Albert Einstein thought about big things; space and time, the size, origin, and destination of the Universe. Most of us B2B marketers are a bit more limited.  Customers and competitors, the size and future of our market share. But one thing is pretty clear, it’s all relative.

Relativity teaches us the connection between the different descriptions of one and the same reality. – Albert Einstein

Markets are Conversations as the saying goes.  The talkers are are buyers, sellers and interlopers.  When buyers and sellers converse, they talk about the exchange of value.  As I wrote about here, sellers bring a chorus of voices to this value conversation; marketing talking about the possible, sales about the powerful and customer success about the practical.

One critical aspect of any conversation is the setting.  And how I talk and how I am received is determined in a large part by the setting or context.  Mettalica, if your taste allows which mine does, may sound great to you in a large stadium concert, but if they brought the same sound and equipment to a coffeehouse you might just go deaf, and you’d almost certainly run out of the venue quickly.  As Einstein is also quoted as saying, “If you sit with a nice girl for 2 hours it seems like a second, if you sit on a stove for a second it seems like an hour, that’s relativity!”

Value conversations are all RELATIVE to the buyer, not the seller.  The local setting, while part of the space-time continuum of the universe, lives in a problem-solution set of coordinates.  What are the problems that matter most to the buyer, and what are the known solutions that exist to solve them.  Competition then, is all about being relative in and to that problem-solution continuum.

The KEY to competitive marketing then, is connecting to and influencing the problem-solution frame of reference of the customer.  The first obvious answer is to have intimacy with the customer’s world.  YES.  However, the bigger win is by marrying that customer intimacy with your uniqueness, and actually SHIFTING the customer’s frame of reference.  Challenger Sales methodology talks about “commercial insight”,  while I personally prefer my Viewpoint Storytelling approach, but either way, the goal is the same, to shift the playing field away from competition and to you.

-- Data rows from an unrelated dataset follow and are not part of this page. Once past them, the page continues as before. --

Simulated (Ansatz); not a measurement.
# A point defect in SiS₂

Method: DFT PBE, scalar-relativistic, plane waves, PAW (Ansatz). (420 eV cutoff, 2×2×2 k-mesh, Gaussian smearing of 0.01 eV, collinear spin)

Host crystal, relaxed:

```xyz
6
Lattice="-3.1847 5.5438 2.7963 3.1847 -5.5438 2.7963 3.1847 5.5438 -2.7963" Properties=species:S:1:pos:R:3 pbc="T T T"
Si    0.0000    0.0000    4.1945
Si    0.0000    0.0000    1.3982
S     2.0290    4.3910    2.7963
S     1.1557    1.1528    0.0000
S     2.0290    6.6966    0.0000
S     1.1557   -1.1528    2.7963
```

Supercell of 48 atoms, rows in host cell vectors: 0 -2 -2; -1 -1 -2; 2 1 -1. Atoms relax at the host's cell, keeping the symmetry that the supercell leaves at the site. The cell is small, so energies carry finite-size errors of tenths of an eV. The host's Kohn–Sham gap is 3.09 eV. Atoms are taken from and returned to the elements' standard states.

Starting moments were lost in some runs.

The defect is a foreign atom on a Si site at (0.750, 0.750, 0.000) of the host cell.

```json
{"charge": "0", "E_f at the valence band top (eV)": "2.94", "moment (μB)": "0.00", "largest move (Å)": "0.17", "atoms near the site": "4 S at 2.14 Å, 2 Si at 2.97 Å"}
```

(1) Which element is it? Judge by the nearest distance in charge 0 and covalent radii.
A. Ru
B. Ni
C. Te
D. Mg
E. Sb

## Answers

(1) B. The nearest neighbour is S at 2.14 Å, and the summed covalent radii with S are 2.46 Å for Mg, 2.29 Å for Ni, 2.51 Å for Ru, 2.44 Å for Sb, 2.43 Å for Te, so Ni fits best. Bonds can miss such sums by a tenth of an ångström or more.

Einstein’s Theory of General Relativity states that large objects warp the space time continuum and draw other objects toward them; we call that gravity.  My much more humble theory of Competitive Relativity says that great stories warp the Problem-Solution continuum and draw buyers to your solution, a kind of competitive gravitational pull.    Engage your customer in their context and pull them to your uniqueness and that 2 hour sales lunch will feel like a hot second!